ALBANY — Last spring, as the University at Albany men’s lacrosse team prepared for its NCAA tournament quarterfinal game against Maryland, TD Ierlan reflected on the path that led the faceoff specialist from Victor High School to UAlbany.
Only a small number of colleges, Ierlan said, made him a recruiting priority the way UAlbany did.
“They’re one of the few schools that really gave me a chance,” Ierlan said. “I’m just hoping to prove them right.”
Now, a little more than a year later, Ierlan has established himself as the top faceoff specialist in the country.
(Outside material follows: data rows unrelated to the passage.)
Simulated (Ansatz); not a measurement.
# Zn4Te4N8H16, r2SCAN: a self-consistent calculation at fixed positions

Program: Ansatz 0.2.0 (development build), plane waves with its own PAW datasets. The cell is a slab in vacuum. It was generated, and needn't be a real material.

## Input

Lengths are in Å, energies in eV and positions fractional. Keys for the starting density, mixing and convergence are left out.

And, now, Ierlan will use his final two seasons of college eligibility for someone other than the Great Danes.
After rumors swirled early in the week on social media that Ierlan was looking to leave UAlbany and Wednesday’s reports that Ierlan had received his release, UAlbany head coach Scott Marr confirmed Thursday that Ierlan had received his full release and the rising junior plans to transfer.
“Our program appreciates all the positive contributions TD made the last two years,” Marr said Thursday in a text message. “Unfortunately, it just didn’t turn out to be the right fit. We wish him well in the future.”
Why Ierlan at UAlbany is no longer the “right fit” is unclear. Attempts to reach Ierlan Wednesday and Thursday were unsuccessful, and Marr was unwilling to offer up much more about the situation.
“It just wasn’t the right fit for both of us,” Marr said Thursday in a brief phone interview. “It is what it is.”
For two seasons, though, Ierlan and UAlbany made for a perfect fit on the field, as the Great Danes’ high-scoring offense provided Ierlan with ample opportunities to contest faceoffs.
Ierlan’s sophomore year at UAlbany produced the best statistical season for a faceoff specialist in NCAA men’s lacrosse history. In a campaign that saw him named the America East Defensive Player of the Year and a second-team All-American, Ierlan set single-season records for faceoff winning percentage (79.1), ground balls per game (13.4), total faceoffs won (359) and total ground balls (254).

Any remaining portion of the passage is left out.